Just got the replacement today. I can't get it to show up in storage management. I don't see it anywhere in BIOS. What stupid mistake am I making? I hear it knocking when the PC starts up. I've tried a few of the other SATA ports. This has got me stumped.
 
I'm going to say that you have insanely bad luck in getting two bad Western Digital hard drives from newegg. Get it RMA'd ASAP, and try one last time, but get fed-ex to ship it this time.... The poor packaging on OEM hard drives from newegg coupled with the 6 foot drops of UPS don't really go together very well.
 
^^ The egg has gotten better at shipping drives. Bubble wrap galore.

Before RMA'ing the second rive I have one question. Have you checked the SATA connection on the drive itself? You said you tried different ports on the motherboard but not that you checked the connection on the drives.
 
Why send the drive back to Newegg at all? I've always boggled at this, because quite frankly it's not Newegg's fault that the drive was FUBAR. In cases where I have faulty equipment, hard drives go to the manufacturer, and motherboards and other printed boards (Video cards, sound cards, etc) within the return period go back to Newegg, but never hard drives. I'm like many geeks out there, I practically worship the 'egg, but hard drives should be returned to the maker first.

I used to be against refurb drives, but I've had refurbs from WD and Seagate that have outlasted new drives from both of these companies, and from others, so I have faith that their process is more finely tuned than Newegg.
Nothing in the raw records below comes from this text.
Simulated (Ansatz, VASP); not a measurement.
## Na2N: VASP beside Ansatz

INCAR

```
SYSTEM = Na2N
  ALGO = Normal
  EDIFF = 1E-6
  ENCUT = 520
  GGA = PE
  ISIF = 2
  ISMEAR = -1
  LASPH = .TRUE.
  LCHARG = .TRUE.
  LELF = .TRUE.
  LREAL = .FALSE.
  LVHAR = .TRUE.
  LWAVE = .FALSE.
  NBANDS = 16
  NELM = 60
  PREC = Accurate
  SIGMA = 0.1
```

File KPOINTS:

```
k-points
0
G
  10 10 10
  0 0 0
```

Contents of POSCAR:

What likely happened here Agent Zero, is that Newegg got your drive back, and sent you another drive from the identical batch of drives they got in a shipment, and while it would be nice to help them identify a bad batch, it's just lost time on your part - send the drive back to the maker so they can record the problem and track trends, instead of relying on Newegg to do that. :)

That's how I do it, your preferences may not be the same, so it's your choice. Just thought I'd offer that bit of insight for what has worked for me.